The imminent entry of IKEA into the Indian market next year has sent the country’s e-commerce majors into a huddle over the drawing board, deciding what to do next to ensure they retain a chunk of the furniture retail pie.
Flipkart has decided to use the one year before IKEA officially launches its store in India to consolidate its position on top of the furniture retail food chain in India. The company has set for itself, an ambitious target to register a 15-fold growth in the high-value category over the next one year. This target also takes into account healthy profits for Flipkart.
The nine-year-old company has so far relied primarily on categories such as electronics, mobiles and apparel to fuel its rapid growth. Flipkart added both furniture and automobiles to its inventory this year, hoping to fuel both growth as well as profits.

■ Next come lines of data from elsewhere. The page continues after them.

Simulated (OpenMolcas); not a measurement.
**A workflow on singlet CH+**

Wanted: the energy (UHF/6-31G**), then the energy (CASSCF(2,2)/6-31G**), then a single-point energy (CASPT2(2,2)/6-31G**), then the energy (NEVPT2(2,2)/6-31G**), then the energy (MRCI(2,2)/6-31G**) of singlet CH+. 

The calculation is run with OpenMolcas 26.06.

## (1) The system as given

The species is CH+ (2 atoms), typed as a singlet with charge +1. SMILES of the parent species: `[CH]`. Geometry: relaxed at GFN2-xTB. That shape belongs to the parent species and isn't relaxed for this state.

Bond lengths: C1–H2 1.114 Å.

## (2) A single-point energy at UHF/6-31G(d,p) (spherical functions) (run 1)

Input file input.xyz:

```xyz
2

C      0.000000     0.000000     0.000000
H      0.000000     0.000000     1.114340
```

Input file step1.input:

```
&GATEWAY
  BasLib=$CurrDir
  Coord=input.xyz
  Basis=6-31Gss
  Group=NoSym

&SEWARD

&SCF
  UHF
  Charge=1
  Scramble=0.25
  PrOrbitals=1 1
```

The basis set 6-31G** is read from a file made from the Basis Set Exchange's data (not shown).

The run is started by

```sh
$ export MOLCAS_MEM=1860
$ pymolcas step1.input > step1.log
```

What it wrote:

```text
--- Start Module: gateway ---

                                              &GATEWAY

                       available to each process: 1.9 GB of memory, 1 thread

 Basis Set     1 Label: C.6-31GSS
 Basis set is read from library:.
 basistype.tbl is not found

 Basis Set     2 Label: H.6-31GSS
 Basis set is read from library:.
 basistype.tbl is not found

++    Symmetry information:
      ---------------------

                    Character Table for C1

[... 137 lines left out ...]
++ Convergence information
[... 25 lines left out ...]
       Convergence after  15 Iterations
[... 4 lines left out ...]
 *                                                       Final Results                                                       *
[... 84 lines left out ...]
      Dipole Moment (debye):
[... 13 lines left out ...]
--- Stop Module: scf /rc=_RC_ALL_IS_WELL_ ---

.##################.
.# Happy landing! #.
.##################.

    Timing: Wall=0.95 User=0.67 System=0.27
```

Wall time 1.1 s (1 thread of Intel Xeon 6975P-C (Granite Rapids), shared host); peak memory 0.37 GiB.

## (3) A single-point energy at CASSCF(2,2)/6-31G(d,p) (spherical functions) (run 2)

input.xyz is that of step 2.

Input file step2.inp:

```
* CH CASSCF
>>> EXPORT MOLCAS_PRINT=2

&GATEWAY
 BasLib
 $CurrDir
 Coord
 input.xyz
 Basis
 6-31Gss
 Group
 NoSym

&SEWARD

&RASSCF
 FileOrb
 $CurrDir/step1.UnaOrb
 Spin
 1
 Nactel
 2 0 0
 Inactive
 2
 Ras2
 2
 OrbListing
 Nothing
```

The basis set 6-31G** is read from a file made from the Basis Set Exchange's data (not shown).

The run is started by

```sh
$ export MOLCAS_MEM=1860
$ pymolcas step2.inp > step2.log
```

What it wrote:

Currently, the e-commerce giant is competing with niche furniture portals such as Urban Ladder, Pepperfry as well as Kishore Biyani’s Hometown which recently acquired FabFurnish.
Accordingt o a report inn ET, Norwest Venture-backed Pepperfry expects to post growth of at least 150 per cent in 2017, while Urban Ladder expects to hit net revenues of Rs 1,300 crore this year. Hometown and Fabfurnish are expected to generate business of Rs 800-1,000 crore by the end of fiscal 2017.
Reducing Burn Rate
Valued at about $15.2 billion in its last round of fund-raising in July 2015, Flipkart has been quickly reducing its burn rate this year, helped along by the lean season for retail sales.
Its two main entities – Flipkart India and Flipkart Internet – reported a combined a loss of Rs 2,000 crore in FY15.
All category heads have been given directions to focus on getting on board “best quality products at lowest cost” with Binny Bansal spending majority of his time with the commerce unit since becoming the CEO.
Bansal has undertaken a management overhaul at the Bengaluru-based company and hastened the process of turning the logistics business Ekart into an independent unit, in search of greater cash flows.
While most large online retail companies have reduced their dependence on discounts as a growth strategy over the last few months, fixed costs at these companies remain high, especially employee costs.
Flipkart has a total headcount of 35,000, out of which around 15,000 are employed by the logistics unit EKart as delivery personnel.
T Rowe Price cuts Flipkart value by 15 per cent
Meanwhile, in an unwelcome development, Mutual fund management firm T Rowe Price has reduced the value of its stake in Flipkart by 15 per cent, becoming the second investor to mark down the online retailer’s estimated worth.
T Rowe Price had participated in Flipkart’s $700-million funding round in December 2014.
In February, Morgan Stanley, another minority investor in Flipkart, downgraded the value of its stock, cutting the company’s valuation from $15.2 billion to $11 billion.
Experts had then attributed the drop to growing competition from global e-commerce giant Amazon and Flipkart’s inability to reach goals set by investors.
T Rowe Price has fixed the per-share value of Flipkart at $120.69 in its March 2016 quarterly filing – down from $142.26 in the previous quarter. As a result, Flipkart’s value would fall to $13 billion from a peak of $15.2 billion.
The markdown this time is not as drastic as the one by Morgan Stanley, which had cut share prices of Flipkart by 27 per cent.